Guest post by Sumona Gupta. Sumona is a Socio-Legal Studies student at the University of Alabama in Tuscaloosa, Alabama. Her work and studies center on immigrant rights in the Southeastern U.S.
In early May, a bill created to ban sanctuary cities from the state of Florida passed the state’s Senate vote, bolstering the controversial and ineffective Secure Communities Program. It is expected to be signed into law by Governor Ron DeSantis, who made outlawing sanctuary cities in Florida one of his key campaign promises. The bill, called SB 168, would require local governments to use their ‘best efforts’ to support federal immigration enforcement authorities. This would include forced compliance with “detainers” - requests from Immigration and Customs Enforcement (ICE) authorities to temporarily hold arrestees suspected of entering the country illegally. Akin to Texas’ anti-sanctuary law, SB 4, Florida’s bill proposes to give the state power to suspend or remove from office local officials that do not comply with federal authorities.
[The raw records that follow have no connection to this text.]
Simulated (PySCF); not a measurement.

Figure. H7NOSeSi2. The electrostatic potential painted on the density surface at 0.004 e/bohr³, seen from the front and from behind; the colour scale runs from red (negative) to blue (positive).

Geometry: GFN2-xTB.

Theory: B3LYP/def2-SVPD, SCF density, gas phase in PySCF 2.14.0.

The passage of SB 168 was highly contentious. Both sides combined emotional appeals with rational arguments in their push for or against the bill. Parents whose son was killed by a twice-deported undocumented man spoke before a committee, urging them to pass the bill. Then, two young girls spoke to the same committee about the struggles of their Honduran immigrant parents, asking the opposite. Over one-hundred business leaders signed a letter telling lawmakers that the bill could irreparably harm the state’s agricultural and construction industries. State Senator Joe Gruters said the bill was not meant to target law-abiding immigrants, but rather that it was only ‘about public safety.’ This statement was one further reiteration of the oft-repeated right-wing narrative that sanctuary city policies allow for criminal aliens to go undiscovered and unpunished by law enforcement.
This argument is not new, however. It has its roots in longstanding xenophobic assumptions of immigrants as criminals. Curbing immigration and controlling immigrant populations because of their perceived criminality has occurred with each successive wave of immigration to the U.S. - first, with the influx of Irish and Chinese immigrants in the 19th century, then later with Italians and Eastern Europeans, and today with Latin-Americans. However, research has consistently disproved the notions that immigrant populations are more criminal than native-born ones or that sanctuary cities enable crime by immigrants. But tying immigrants to crime has now reached past political rhetoric, as immigrants are not only considered more criminal, but are treated as such by immigration enforcement authorities through the adoption of criminal prosecution and detention methods.
Sanctuary policies are meant to counter the ‘crimmigration’ paradigm which includes the Secure Communities Program. U.S. law enforcement is somewhat unique in its decentralized nature – police and localities are usually given more latitude when it comes to setting their own procedures for participating in enforcement of federal immigration laws. Though immigration enforcement is meant to be carried out by federal authorities in the U.S., the Department of Homeland Security sought to convince states and local law enforcement agencies that they were required to fully participate in its new program Secure Communities beginning in 2008. When a person is arrested by state or local authorities for a criminal offense, their fingerprints are taken and submitted to the Federal Bureau of Investigation for a criminal record check. Under Secure Communities, the Department of Homeland Security (which oversees ICE) also receives those fingerprints automatically. ICE checks the prints with its databases and sends a request for local authorities to detain suspected aliens. These requests, called ‘detainers,’ remain for a period of 48 hours in which the suspect may be moved into federal immigration custody and deportation proceedings. The detainer can remain even if they have paid bail or would otherwise be deemed eligible for release.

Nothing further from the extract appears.